Poverty exists throughout Britain, even in the often idealised countryside
The government needs to launch a serious campaign to tackle severe deprivation in the UK, whilst ensuring rural poverty is not forgotten.
In 2005, David Cameron delivered a speech to the Centre for Policy Studies. It was perhaps his best ever. He called for the “elimination of poverty” and condemned social deprivation as a root cause of inner-city unrest. He pointed to flaws of the then government’s approach to welfare; too much “form-filling” and “bureaucracy” had resulted in the exclusion of “millions… who are defeated by the bureaucracy, and end up with none of the support to which they’re entitled”. He expressed shock and anger that, “in the fourth richest country in the world” anybody had to rely on “food parcel[s] to survive”.
Clearly, action did not match up to rhetoric. When David Cameron became Prime Minister in 2010, there were 66 food banks. There are now over 2200. In a U-turn that would make Theresa May blush, in 2012 Cameron described food bank usage as “part of what I call the Big Society”. Despite the scepticism of many in politics or the media, there should be no doubt that extreme poverty exists in Britain, and that it is on the rise. While inequality has stayed static over the past decade, rising prices, economic uncertainty, and ill-considered welfare reforms have tipped millions of people into deep financial hardship.
The Joseph Rowntree Foundation describes this as destitution - defined as having a lack of access to the necessities of a decent life (e.g shelter, food, clothing and utilities). Their recent report, Destitution In The UK 2020, found that 2.4 million people lived in these conditions during 2019, including 550,000 children. This is consistent with the Department for Work and Pensions’ new food insecurity measure, which found that 4% of households faced “very low food security”, and saw “substantive disruption” in their food intake due to lack of money. The All-Party Parliamentary Group on Hunger reported in 2014 that: “with rising national income nobody would have predicted that… there would be a significant number of hungry people in Britain, but there are” and that hunger is now regarded “as a permanent fact of life” in many communities.
Aside the economic and social cost to society of such dire poverty, this should not be acceptable on a moral level. In a country with Britain’s vast resources, no child should go to school hungry or come home not knowing whether they will get a decent meal in the evening. No family should have to choose between paying utilities or putting food on the table.

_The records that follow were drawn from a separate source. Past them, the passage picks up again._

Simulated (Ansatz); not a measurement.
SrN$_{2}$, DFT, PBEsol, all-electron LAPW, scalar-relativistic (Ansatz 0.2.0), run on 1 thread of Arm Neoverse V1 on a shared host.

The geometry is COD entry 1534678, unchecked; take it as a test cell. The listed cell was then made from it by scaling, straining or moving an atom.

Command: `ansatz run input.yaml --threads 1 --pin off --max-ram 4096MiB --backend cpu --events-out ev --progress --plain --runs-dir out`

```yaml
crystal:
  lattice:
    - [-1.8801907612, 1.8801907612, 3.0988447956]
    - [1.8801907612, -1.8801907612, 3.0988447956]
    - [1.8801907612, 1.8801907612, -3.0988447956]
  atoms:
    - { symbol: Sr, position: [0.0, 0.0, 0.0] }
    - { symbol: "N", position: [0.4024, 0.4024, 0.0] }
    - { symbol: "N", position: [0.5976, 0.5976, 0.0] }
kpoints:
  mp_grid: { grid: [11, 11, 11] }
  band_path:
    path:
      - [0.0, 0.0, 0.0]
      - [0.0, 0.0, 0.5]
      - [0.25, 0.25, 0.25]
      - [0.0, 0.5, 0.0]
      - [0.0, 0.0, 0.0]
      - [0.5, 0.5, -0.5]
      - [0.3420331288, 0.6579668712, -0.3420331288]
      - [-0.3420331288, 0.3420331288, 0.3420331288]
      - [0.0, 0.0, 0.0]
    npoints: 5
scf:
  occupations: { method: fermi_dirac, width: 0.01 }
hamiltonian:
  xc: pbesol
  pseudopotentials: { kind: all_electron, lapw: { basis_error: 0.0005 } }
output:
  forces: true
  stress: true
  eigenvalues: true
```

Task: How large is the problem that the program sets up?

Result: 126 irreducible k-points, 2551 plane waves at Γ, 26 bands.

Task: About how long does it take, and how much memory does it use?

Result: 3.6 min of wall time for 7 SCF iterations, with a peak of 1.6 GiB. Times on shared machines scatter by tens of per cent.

Popular wisdom dictates that poverty is almost exclusively an urban phenomenon. Rural areas are perceived as idyllic, unspoiled lands of great natural beauty. But the picturesque views can often serve to hide a far less pleasant reality. As researcher Alistair James Scott describes, “while urban areas are the more deprived… [poverty] is not confined to urban areas”. Importantly, Scott found that those in rural areas were more likely to suffer ‘opportunity and mobility deprivation’, defined as a lack of access to basic services and facilities.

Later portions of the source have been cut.